Data Processing within Big Data Discovery

Data Processing collectively refers to a set of processes and jobs, all launched by Big Data Discovery once it is deployed. Many of these processes run in Hadoop and perform discovery, sampling, profiling, and enrichment of source data.

Data Processing Workflow

A Data Processing workflow is a stage in Big Data Discovery processing that includes:

Discovery of source data in Hive tables
Loading and creating a sample of a data set
Running a select set of enrichments on this data set
Profiling the data
Transforming the data set
Exporting data from Big Data Discovery into Hadoop

More information on some of these topics is found below.

You launch the data processing workflow either from Studio (by creating a Hive table), or by running the Data Processing CLI (Command Line Interface) utility. As a Hadoop system administrator, you can control some parts of the data processing workflow.

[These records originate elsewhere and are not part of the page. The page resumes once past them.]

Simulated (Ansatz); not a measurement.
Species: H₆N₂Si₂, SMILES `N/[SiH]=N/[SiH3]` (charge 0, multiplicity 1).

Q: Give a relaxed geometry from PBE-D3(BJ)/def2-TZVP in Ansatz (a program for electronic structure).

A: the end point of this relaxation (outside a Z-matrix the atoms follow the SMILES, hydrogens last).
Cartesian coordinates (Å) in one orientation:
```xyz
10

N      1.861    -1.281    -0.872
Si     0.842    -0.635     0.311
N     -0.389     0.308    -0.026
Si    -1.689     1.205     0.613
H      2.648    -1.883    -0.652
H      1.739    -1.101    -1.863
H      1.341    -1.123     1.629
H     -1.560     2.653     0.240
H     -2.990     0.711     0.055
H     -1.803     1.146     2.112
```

The following diagram illustrates how the data processing workflow fits within the larger picture of Big Data Discovery:

This diagram describes how Data Processing component fits into Big Data Discovery.

The steps in this diagram are:

The data processing workflow starts either from Studio (automatically), or when you run the Data Processing CLI.
The Spark job is launched on those CDH NameNodes on which Big Data Discovery is installed.
The counting, sampling, discovery and transformations take place and are processed on CDH nodes. The information is written to HDFS and sent back.
Next, the data processing workflow launches the process of loading the records and their schema into the Dgraph, for each discovered source data set.

Sampling of a data set

During data processing, Big Data Discovery discovers data in Hive tables, and performs data set sampling and initial data profiling using enrichments.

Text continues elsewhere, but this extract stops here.